SORAN, Iraq: On a deserted road not too far from the border between Iran and Iraqi Kurdistan, Satar Barsirini looked up at the sky, now streaked with jets and drones.
Iraq’s Kurdish region has found itself caught in the crossfire of a regional war triggered by US and Israeli attacks on the Islamic republic.
Dressed like the Kurdish fighters he once served alongside, Barsirini still wears the khaki shalwar, fitted jacket and scarf wrapped around his waist.
Though recently retired, he refuses to give up his peshmerga uniform as he tills his small plot of land.
The rumble of jets and hum of drones “come from everywhere. Especially at night,” he told AFP in the hamlet of Barsirini, dozens of kilometers from the border.
He described the “shiver in our flesh” as the drones hit the ground outside.
“I feel bad for the people, because we have paid a lot in blood to liberate Kurdistan... We just want to live.”
Irbil, the autonomous region’s capital, and the valleys leading to the border have been targeted by Tehran and the Iraqi armed groups it supports.
American bases there have come under fire, as have positions held by Iranian Kurdish parties — the same ones US President Donald Trump said it would be “wonderful” to see storm Iran.
But Iran warned on Friday it would target facilities in Iraqi Kurdistan if fighters crossed into its territory.
“This isn’t my war,” said 58-year-old Barsirini.
He recalled the brutal repression and flight into the snowy mountains after the 1991 Kurdish uprising that followed the first Gulf War.

- ‘Dangerous people’ -

The uprising was repressed, leading to an exodus of two million Kurds to Iran and Turkiye.
“When we fled the cities for our lives, we went to Iran. They helped us, they gave us shelter and food,” he said.
The Kurds would not forget that, Barsirini stressed, adding that they could not just “turn against them” now to support the US and Israel.
“I don’t trust (Americans). They are dangerous people,” he said.
The Kurds, an ethnic minority with a distinct culture and language, are rooted in the mountainous region spread across Turkiye, Syria, Iraq and Iran.
They have long fought for their own homeland, but for decades suffered defeats on the battlefield and massacres in their hometowns.
They make up one of Iran’s most important non-Persian ethnic minority groups.
A week of war has gripped daily life in Iraqi Kurdistan, residents told AFP.
“People are afraid,” said Nasr Al-Din, a 42-year-old policeman who, as a child, lived through the 1991 exodus — “thrown on a donkey’s back with my sister.”
“This generation is different from the older ones” that have seen “seen fighting.”
Now, he said, you could be “sitting down in your home... and all of a sudden a drone hits your house.”
“We may have to go into town or somewhere safer,” said Issa Diayri, 31, a truck driver waiting in a roadside garage, his lorry idle for lack of deliveries from Iran.

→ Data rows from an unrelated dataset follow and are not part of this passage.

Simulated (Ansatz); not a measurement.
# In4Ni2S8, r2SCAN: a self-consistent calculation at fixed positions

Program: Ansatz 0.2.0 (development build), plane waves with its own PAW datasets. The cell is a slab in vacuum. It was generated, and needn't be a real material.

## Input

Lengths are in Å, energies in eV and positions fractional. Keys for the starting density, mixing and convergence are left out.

- ‘Shouldn’t get involved’ -

Soran, a small town of 3,000 people about 65 kilometers (40 miles) from the border, was hit Thursday by a drone that fell in the middle of a street.
There, baker Yussef Ramazan, 42, and his three apprentices, hurriedly made bread before breaking their fast.
But, living so close to the Iranian border, he said “people are afraid to come and buy it.”
He told AFP he did not think it was a good idea “for the Kurdish region to get involved in this war.”
“We are not even an independent country yet. We would like to become one, but we are nothing for now, so we shouldn’t get involved in these situations.”
Across the street, Hajji watched from his empty dry cleaning shop as the road cleared.
Before the war, the town was crowded as evening fell, he said, declining to give his full name.
“But after the drone explosion, no one was here. In five minutes, everyone left the street and no one was out.”